When extruded into fibers through pores in an industrial spinneret, the individual polymer chains tend to align because of viscous flow. If subjected to cold drawing afterwards, the fibers align further, increasing their crystallinity, and the material acquires additional tensile strength.[2] In practice, nylon fibers are most often drawn using heated rolls at high speeds.
Block nylon tends to be less crystalline, except near the surfaces due to shearing stresses during formation. Nylon is clear and colorless, or milky, but is easily dyed. Multistranded nylon cord and rope is slippery and tends to unravel. The ends can be melted and fused with a flame to prevent this.

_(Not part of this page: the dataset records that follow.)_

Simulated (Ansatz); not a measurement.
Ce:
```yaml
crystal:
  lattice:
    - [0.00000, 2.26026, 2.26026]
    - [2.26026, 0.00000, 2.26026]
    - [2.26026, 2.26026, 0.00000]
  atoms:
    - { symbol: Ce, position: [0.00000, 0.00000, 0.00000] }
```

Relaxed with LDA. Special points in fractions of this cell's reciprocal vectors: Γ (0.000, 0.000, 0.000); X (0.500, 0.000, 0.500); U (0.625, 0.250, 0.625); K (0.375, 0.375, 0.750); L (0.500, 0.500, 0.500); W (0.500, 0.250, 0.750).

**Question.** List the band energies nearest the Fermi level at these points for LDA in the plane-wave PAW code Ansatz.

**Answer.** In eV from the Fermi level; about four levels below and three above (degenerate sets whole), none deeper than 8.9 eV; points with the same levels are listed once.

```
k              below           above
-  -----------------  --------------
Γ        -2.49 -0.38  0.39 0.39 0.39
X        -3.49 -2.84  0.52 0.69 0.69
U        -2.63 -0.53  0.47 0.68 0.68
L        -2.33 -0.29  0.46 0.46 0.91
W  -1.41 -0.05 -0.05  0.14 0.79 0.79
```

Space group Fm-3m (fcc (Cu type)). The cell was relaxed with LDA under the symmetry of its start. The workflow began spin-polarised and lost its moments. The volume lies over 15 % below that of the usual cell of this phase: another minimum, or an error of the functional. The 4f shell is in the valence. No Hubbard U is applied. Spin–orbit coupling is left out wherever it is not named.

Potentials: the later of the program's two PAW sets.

There are carbon fiber/nylon composities with higher density than pure nylon.

Historical uses
Bill Pittendreigh, Dupont industries, and other individuals and corporations worked diligently during the first few months of World War II to find a way to replace Asian silk with nylon in parachutes. It was also used to make tires, tents, ropes, ponchos, and other military supplies. It was even used in the production of a high-grade paper for U.S. currency. At the outset of the war, cotton accounted for more than 80% of all fibers used, and manufactured and wool fibers accounted for the remaining 20%. By August, 1945, manufactured fibers had taken a market share of 25% and cotton had dropped.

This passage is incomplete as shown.